Free music!
Okay, so I buy a LOT of tickets. Like, um… well, I see about 500 bands a year. And I blog about it a lot. It’s kind of ridiculous how many tickets I have laying around the house. Like I ought to be able to buy bonds or something against them. It’s like a form of currency. Um. Or something. Here’s a picture:

But that is not the point I am making today. Today, I am thinking a different thought. So, like, as you probably guess, and can see from the picture, I buy a lot of tickets from Ticketmaster.
For the last year or two, Ticketmaster and Apple have been running an iTunes promotion. When you buy a ticket from ticketmaster, you get a free song.

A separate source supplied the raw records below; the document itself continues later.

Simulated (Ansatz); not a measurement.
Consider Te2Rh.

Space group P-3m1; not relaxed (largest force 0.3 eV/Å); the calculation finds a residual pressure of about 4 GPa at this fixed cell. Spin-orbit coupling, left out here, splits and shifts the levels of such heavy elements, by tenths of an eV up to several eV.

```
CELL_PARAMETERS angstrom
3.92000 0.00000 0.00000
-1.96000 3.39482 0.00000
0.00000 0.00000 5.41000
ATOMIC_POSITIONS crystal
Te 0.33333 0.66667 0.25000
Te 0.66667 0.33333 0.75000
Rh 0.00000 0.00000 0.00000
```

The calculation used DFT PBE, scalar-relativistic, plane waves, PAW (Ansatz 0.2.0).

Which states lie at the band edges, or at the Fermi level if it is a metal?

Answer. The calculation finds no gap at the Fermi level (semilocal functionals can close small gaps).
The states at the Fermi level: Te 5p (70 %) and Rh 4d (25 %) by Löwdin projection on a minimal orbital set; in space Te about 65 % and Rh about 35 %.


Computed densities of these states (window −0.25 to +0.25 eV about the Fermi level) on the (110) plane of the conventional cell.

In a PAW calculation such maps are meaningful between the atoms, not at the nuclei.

So I buy two tickets at a time, so I get two free iTunes songs. About once a month, I go through all the calendars of all the clubs I like in Boston and New York and buy tickets for any upcoming show I may want to see. There’s a complicated math algorithm here about my travel schedule and buying tickets for shows I don’t end up going to, and resorting to scalpers, but basically it’s cheaper to buy them even if I’m not definitely going to make it, plus I get the added bonus of making my friends happy when I drop free tickets on them.
But that is not the point I am making today either.
This iTunes thing has, basically, made it so I’ve bought almost no new music in the last few years. This isn’t 100% true of course, I still buy things like new Suicide box sets and out of print Epic Soundtracks records, but basically, whenever I hear some song I like, and I want to own it – be it some catchy new single by the Ting Tings or a Goldfrapp choral version, I have more than enough free songs from Ticketmaster to cover me. Like I never run out. I am, basically, purchasing free music.

(And that’s not having bought any tickets in a month or so. I’ll be back to like 20 by Monday)
Everyone’s getting paid here. There is no piracy. This is interesting to me for two reasons: first, it is totally 100% a Branded Utility, as Ben and Johnny coined so many years back. Secondly, it kind of shows me that the music industry maybe isn’t dying at all, just changing.